Monday, April 22, 2013

Happy Earth Day/Where the Deer and the Antelope Play



A few mornings ago, I awoke stumbling out of a dream--caught in the vortex of my subconscious, it felt like forever before I could open my eyes. There was an enormous orange moon that turned out not to be a moon at all, but some kind of balloon-like satellite. This not-moon had fallen from the sky and came to rest on the street. The Someone was there, pointing out a small control box attached to the edge of the glowing sphere. And there were antelope. As the antelope bounded by--paying no heed to the fallen moon--their legs seemingly spring-loaded, I reminded the Someone of the backpacking trip where we'd seen a herd of them. Back in those pre-Wikipedia days, there were inexpensive guidebooks and pamphlets often purchased by hikers and day-walkers who wanted to learn the names of those wild things they might encounter on the trail. The backpacking trip I mentioned in the dream was a real life backpacking trip, and  I'll bet there's a booklet still on the shelf in the study in the house where I no longer reside, a check mark next to the picture of the animal who, it turns out, is not actually an antelope at all.

Yesterday, my mom pointed out an article which seems to have disappeared from the electronic version of my L.A. Times. I did, however, find THIS.  I was stunned to read that the pronghorn is critically endangered. Only fifty left in the wild? Today I dropped into a sort of Earth Day rabbit hole. I just couldn't wrap my head around it. While I often delighted in watching old movies with my kids and saying things like, "Look, oh my god, look, that's a typewriter," or "See that? It's a telephone with a dial! That's why we say dial tone," I don't ever want to say that I saw an entire herd of pronghorn in 1979, and that no one will ever see them in the wilderness again.

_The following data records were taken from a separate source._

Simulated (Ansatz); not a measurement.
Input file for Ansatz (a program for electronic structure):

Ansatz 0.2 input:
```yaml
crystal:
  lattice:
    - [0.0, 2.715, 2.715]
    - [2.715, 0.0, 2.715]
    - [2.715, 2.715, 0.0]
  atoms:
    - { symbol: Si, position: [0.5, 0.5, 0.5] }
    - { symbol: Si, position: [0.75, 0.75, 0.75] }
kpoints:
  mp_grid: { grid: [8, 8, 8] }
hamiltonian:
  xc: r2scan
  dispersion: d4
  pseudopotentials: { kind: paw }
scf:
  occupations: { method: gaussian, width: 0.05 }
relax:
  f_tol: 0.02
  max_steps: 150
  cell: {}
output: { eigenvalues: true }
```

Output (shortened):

After  an hour with my iPad in the dentist's office waiting room while my mom had some work done, I'm happy to report that the peninsular pronghorn mentioned in the above link, is not the only sub-species of pronghorn on the planet Earth. The type I came across somewhere in the Sierra, seems to be managing--though my heart sunk a bit at THIS. I am not anti-hunting, but my brain did another trip back to the 70s when the Someone and I sat at the newly installed computers circa 1974 (could this be?--or am I conflating college with law school?) playing a game where the object was to properly manage the bison herd of  a by-gone era. We wiped them out. Inadvertently. Best intensions and all that, but oops! No more bison.

So, while I have no idea why I am still dreaming of the Someone occasionally, or why I dreamed of antelope, Happy Earth Day. The pronghorn is the fastest land mammal in the western hemisphere and also has the longest land mammal migratory route. Seen in the wilderness, they will take a backpacker's breath away, the white stripes across their throats streaking through the dappled light like no Nike swoosh has ever done. Your body will throb with adrenaline to be in the presence of so many wild animals at once. Your brain will grapple with their vertical springing vis a vis the swiftness at which they pass you by. Then you'll stand there stunned at what you've seen, the pronghorns long gone.

Photo Credit: michellefrancisphoto.smugmug.com

2 comments:

Ms. Moon said...

This is what I think- that as we allow species to disappear, we are made shadows of ourselves as humans.

Elizabeth said...

Wow. This is one hell of a blog post.

You need to read Wendell Berry's "The Contrariness of the Mad Farmer."